WHAT are the policies of the 11 political parties contesting this month’s Presidential election?
This is probably one question that comes to the mind of political observers as they listen to Presidential contenders’ campaign.
In the political arena currently, the campaigns are awash with promises of freebies.
While some candidates are promising free education, others are pledging to pay farmers on time when they deliver their maize to the Food Reserve Agency on time.
Despite all those promises still the political leaders are not discussing the policy direction of their political parties.
Assuming the other 10 contenders won the Presidency, does it mean they will just fit into the policy direction of Patriotic Front government and only improve on efficiency?
According to scholars, a policy is a deliberate system of principles to guide decisions and achieve rational outcomes.
There is need for Presidential hopefuls to explain their policy direction assuming they had an opportunity to rule Zambia.
In the post-Independence era of the United National Independence Party (UNIP), the new government introduced free education policy.
In fact, there were so many public services which were funded by the State treasury.
Since the colonists left a sound treasury, the free provision of various services worked well but not for long.
As the population grew and the need for social amenities increased, the free provision of social services could not be sustained.
This brought about agitation in the country which led to change of government.
The era of UNIP ended because the party of Independence could not continue with the policy of free social services.
Simply put, the provision of free social services on State coffers is an expensive understanding which cannot be sustained.
This is the reason why the MMD of 1991 did not promise free public services.
In his wisdom, MMD president Frederick Chiluba asked people to sacrifice as subsidies and other free provision of public services were not sustainable.
The policy shift on free public services worked well for the MMD government as people themselves started paying for most services.

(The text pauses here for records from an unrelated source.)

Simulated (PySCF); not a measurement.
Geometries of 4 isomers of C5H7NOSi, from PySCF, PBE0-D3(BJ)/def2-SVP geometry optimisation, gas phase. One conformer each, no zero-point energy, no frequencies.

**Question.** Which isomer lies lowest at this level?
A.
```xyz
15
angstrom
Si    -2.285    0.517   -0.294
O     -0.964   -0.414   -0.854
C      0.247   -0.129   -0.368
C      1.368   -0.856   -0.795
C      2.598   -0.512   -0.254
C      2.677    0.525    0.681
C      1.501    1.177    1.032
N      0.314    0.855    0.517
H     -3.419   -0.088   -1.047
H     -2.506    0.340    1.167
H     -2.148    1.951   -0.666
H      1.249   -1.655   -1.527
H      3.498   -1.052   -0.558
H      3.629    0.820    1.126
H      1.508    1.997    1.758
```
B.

This resulted in less pressure on the State treasury.
In the current campaigns for the Presidency left vacant by Mr Michael Sata who died on October 28 last year, we are not hearing the policy direction of most contenders on the various promises being made.
It is important for Presidential hopefuls to understand the public service’s functioning is driven by policy.
In the absence of policy to guide decisions, it becomes difficult for the political leaders achieve set goals.